Contents:
Everyone has opinions about coding style. This document contains some high-level advice. It doesn't go into minutiae like how many spaces per indentation level or whether curly braces belong on the same line as a conditional or on their own line. Details like that don't matter, so long as they are consistent. (If they are inconsistent, then the code becomes much harder to read!) Rather, this document focuses on more important issues.
Many other coding convention documents are available. Even more valuable are descriptions of good ways to design and write code. For Java programmers, I highly recommend Josh Bloch's book Effective Java.

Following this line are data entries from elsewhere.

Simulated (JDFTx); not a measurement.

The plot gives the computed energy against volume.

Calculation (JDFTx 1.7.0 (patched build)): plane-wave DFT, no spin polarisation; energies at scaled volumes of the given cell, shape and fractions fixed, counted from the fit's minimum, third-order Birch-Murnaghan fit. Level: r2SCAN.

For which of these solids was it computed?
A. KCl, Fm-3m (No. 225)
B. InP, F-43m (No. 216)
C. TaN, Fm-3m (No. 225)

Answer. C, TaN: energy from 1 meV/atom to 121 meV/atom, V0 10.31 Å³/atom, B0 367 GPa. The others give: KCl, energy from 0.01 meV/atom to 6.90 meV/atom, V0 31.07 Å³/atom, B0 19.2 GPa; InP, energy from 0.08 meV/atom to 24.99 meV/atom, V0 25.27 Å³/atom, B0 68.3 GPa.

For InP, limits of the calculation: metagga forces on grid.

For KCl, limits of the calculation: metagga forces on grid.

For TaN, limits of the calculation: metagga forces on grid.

When you add a new procedure to a file, don't just type it wherever your cursor happens to be. Instead, place related procedures together. It is often helpful to put a block comment (e.g., starting with a row of 75 asterisks, or whatever style you use, so long as you are consistent) at the beginning of each group of related procedures. Such block comments divide the file into sections that are readily apparent to readers.
In general, put public methods before private ones in your files. Organize your file with helper methods (whether public or private) after the main entry points. This permits readers to read your code top-down, which is more comprehensible: the purpose of each piece of code, and how it fits into the whole, is obvious. A reader can forward-reference to just the specification, not the whole implementation, of a helper method. This doesn't mean you necessarily have to write your in a code top-down order, but do organize it that way for readers.
Every code file that you write (Java classes, Perl scripts, etc.) needs to have a comment at the top explaining exactly what it does and, if applicable, how to run it. Otherwise it will be a mystery to others — and perhaps to you when you return to it. In some cases one or two sentences will do; in many other cases, the description needs to be more complete. Every non-trivial procedure should also contain a brief comment saying what it does. In the case of Java, there should be valid Javadoc comments for every method (both public and private). Each parameter should be described as well unless they are completely obvious. Don't add useless comments that just repeat the name of the parameter and its type, or in which the @returns clause is essentially identical to the procedure summary. Comments should enlighten, not merely repeat.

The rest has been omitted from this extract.